First this Q might be trivial thus apologies.

Consider two bar electromagnets that can simulate bar magnets M1 and M2, placed end to end at distance D apart (North Pole of M1 facing South Pole of M2). Magnet M1 is 'fixed' to a base. Assuming both electromagnets have the Current I1 and Voltage V1.

The magnets will attract each other and M2 will travel the distance D in some time T1.

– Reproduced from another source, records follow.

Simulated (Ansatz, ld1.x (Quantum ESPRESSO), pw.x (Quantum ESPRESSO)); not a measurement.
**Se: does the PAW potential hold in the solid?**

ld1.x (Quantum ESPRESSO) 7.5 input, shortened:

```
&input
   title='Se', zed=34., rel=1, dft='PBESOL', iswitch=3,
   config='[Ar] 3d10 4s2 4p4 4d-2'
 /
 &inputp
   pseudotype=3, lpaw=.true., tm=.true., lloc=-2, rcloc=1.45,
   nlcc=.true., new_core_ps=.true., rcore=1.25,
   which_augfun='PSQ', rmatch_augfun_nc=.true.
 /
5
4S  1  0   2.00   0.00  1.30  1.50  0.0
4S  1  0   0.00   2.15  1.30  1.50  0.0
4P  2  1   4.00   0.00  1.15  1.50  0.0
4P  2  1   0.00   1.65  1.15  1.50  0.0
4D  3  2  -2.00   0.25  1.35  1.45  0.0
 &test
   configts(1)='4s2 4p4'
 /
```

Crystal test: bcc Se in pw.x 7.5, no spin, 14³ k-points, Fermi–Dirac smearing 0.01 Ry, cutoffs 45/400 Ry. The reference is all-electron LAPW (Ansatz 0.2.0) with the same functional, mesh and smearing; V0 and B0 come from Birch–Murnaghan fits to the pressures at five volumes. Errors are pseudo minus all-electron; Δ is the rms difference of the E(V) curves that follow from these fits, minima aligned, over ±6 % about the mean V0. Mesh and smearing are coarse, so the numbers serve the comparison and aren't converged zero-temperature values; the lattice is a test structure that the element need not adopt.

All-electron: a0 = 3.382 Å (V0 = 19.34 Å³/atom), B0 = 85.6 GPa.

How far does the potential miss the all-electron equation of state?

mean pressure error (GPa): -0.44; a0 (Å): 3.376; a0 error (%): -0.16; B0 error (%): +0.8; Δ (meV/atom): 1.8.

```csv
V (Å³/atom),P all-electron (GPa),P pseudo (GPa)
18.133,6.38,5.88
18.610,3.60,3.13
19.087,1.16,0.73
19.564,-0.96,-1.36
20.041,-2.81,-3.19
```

How will the the Net effective force of attraction (considering the effects of Back EMF) thus time taken, change with change in:

1. Current
2. Voltage
3. Important: We have to keep in mind the 'Back EMF' generated due to motion, that negates this attractive motion and how it changes with Current and Voltage (the part which I am unsure of).
Q1. Is there a simple formula for the Net Force (and time taken) w.r.t. changes in the above 3.?
Q2. In other words how does changing the parameters, affects the time M2 will take to travel distance D?

2. May 23, 2015

### Hesch

The question is not trivial, it is complicated. A lot of information is needed, such as:

- magnetic induction ( B-field ).
- cross section area of bars.
- length of bars
- mass of M2
- magnetic permeability in bars
- characteristic of power supply ( current source / voltage source ).
- impedance in coils

I think that a numerical calculation by computer is necessary, that will do the job within some minutes.

3. May 23, 2015

### Student149

Thank you for the reply. I do understand that various parameters are involved. But we can assume the ones like:
- cross section area of bars.
- length of bars
- mass of M2
- magnetic permeability in bars
- characteristic of power supply ( current source / voltage source ).
- impedance in coils

as some random feasible values. The only thing of interest is that how the time taken to travel changes with change in Current and/or voltage. That too, to a reasonable approximation. Something of a graph[Current/Voltage vs Time taken to travel distance D] or a formula to generate it. I have no clue of both, thus needed some help.

4. May 23, 2015

### Hesch

B = μ * H = μ0 * μr * H. Say that μr (as for the core) is constant ≈1000. If you multiply the current by a factor k, both B and H will be multiplied by k.

The magnetic energy density, Emagn = ½ * B * H [ J / m3 ], so Emagn will be multiplied by k2.

F = ΔE / ΔV = ΔE / ( A * Δd ), ( E is total magnetic energy, V is the (small) volume of airgap, A is cross section area of airgap, d is distance at any time ), thus also the force will be multiplied by k2.

Now, F = m * a, and d = ½*a*t2 → t = √( 2d / a ), which leads to that time is inverse proportional to k.

Last edited: May 23, 2015
5. May 23, 2015

### Student149

Thank you for such a clear answer. Much grateful.

6. May 25, 2015

### Student149

Another doubt in the Q. I think we missed the effect of change in Back Emf when increasing the Current by a factor of k (and thus on the change in time taken to travel distance D). This was an important part. Any comments?

7. May 26, 2015

### Hesch

If you use a voltage-source as power supply ( constant voltage output ), then: Yes.

But if you use a current-source as power supply, it automatically compensate this back-emf, and the current will be constant no matter that some back-emf arises.

By a "normal" powersupply you can make it a current-source by:

1) Set the current-limit to some level.
2) Set voltage-output to maximum.

The supply will automatically control the output voltage so that the current will be: Iout = Ilimit.